Sequence to Sequence Learning with Neural Networks

Using LSTMs for general sequence-to-sequence problems

Deep neural networks are powerful machine learning models that achieve excellent performance on difficult problems. If there exists a parameter setting of a large DNN that achieves good results, supervised backpropagation will find these parameters and solve the problem.

The Problem

Many important problems are best expressed with sequences whose lengths are not known a-priori. For example, speech recognition and machine translation are sequential problems. Likewise, question-answering can also be seen as mapping a sequence of words representing the question to a sequence of words representing the answer.

The Approach

The core idea is to use one LSTM to read the input sequence, one timestep at a time, to obtain a large fixed-dimensional vector representation, and then use another LSTM to extract the output sequence from that vector.
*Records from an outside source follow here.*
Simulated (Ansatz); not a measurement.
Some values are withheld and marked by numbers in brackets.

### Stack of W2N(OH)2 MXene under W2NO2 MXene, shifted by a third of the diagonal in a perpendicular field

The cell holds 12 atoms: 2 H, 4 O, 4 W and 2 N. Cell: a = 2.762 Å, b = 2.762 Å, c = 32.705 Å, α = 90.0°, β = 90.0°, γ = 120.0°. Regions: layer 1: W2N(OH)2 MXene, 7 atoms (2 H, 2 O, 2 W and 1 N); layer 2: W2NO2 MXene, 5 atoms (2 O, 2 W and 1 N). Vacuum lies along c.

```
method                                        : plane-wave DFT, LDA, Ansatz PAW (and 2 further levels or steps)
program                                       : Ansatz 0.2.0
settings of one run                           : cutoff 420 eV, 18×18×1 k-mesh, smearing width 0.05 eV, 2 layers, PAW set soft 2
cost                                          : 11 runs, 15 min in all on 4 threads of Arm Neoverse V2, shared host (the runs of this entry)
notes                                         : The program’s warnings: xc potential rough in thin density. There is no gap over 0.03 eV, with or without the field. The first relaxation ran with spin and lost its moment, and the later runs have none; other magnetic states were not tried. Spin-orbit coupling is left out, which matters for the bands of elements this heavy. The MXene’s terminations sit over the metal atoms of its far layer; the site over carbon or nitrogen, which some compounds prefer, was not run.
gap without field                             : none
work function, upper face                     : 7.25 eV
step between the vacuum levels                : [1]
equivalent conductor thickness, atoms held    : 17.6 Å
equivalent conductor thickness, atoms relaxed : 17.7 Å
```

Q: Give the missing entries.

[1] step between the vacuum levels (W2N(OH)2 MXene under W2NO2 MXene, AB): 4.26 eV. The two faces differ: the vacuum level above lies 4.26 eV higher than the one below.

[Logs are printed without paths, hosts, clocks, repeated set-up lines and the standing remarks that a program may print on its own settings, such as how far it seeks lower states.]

The second LSTM is essentially a recurrent neural network language model, except that it is conditioned on the input sequence.

Key Properties

  • The LSTM learns to map an input sequence of variable length into a fixed-dimensional vector representation
  • The encoder-decoder architecture separates input processing from output generation
  • Attention mechanisms (in later work) address limitations of fixed-size representations

Related Work

  • Kalchbrenner and Blunsom, "Recurrent continuous translation models" (EMNLP, 2013)
  • Cho et al., "Learning phrase representations using RNN encoder-decoder for statistical machine translation" (2014)